However, it might be possible to recognize the (posibly macroexpanded) Elixir operators in the erlang source and mutate that. I have to look a little deeper. Another problem with this approach is that I don’t know how to mutate operators inside guard clauses (I can’ simply add arbitrary functions there…)

I have now tested this in practice and I believe it’s not true (although I’m compiling Erlang code, not Elixir code). The bottleneck might be actually running the tests (it depends on your test suite, of course)… And because I’m instrumenting the code to be able to switch mutations without compiling the code, my tests become slower. Running the test suite for the unmutated Enum module takes about 1.7s on my machine. With my mutated code it takes ~3s (almost twice as slow!).

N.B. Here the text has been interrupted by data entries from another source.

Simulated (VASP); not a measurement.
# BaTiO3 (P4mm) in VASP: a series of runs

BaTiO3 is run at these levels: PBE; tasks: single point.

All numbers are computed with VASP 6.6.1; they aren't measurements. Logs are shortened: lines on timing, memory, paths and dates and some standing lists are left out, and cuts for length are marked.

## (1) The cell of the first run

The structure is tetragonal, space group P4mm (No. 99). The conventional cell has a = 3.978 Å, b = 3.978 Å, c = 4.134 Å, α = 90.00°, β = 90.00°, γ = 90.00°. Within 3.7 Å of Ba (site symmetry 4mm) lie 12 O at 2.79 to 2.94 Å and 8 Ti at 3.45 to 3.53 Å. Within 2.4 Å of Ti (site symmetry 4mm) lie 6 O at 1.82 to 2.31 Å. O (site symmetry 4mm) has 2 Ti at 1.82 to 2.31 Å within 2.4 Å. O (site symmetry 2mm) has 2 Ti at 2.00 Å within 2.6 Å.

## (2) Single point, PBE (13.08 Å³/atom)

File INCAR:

However, if I can fail the whole suite as soon as a test fails, then I might be able to kill a mutant in miliseconds, and in that case avoiding the recompilation of Elixir code might be worth it… I don’t know, but I’m not so certain I should proceed with Darwin’s approach instead of yours.

Are you already trying one mutation at a time instead of all at once?

Hey @tmbb. No, I haven’t tried “one mutation at a time instead of all at once”. I’m now focusing on trying to have test coverage by individual test instead of by each whole module. This would allow me to evaluate mutation coverage in a more fine-grained way and have more realistic coverage (not as low, in practice), for each of the modifications I make.

Currently, I run an (all at one) mutation on a module, run the whole test module on in and check failures. If some test passes, then I flag it as a survived mutant (bad). But sometimes, I may be changing only function X and not function Y, but testing functions X and Y as part of the same test module.

If I can have finer-grained test coverage, I could understand only function Y is covered by test Y, and only try and modify that on the mutation run. Same goes for X. Better, more accurate coverage would come out of this. But it’s not trivial to do without being a bit hacky. I’ll try and get there. I’ll keep on posting any relevant developments here. Right now I’m not even pushing changes to my remote, since it’s all very experimental at this stage.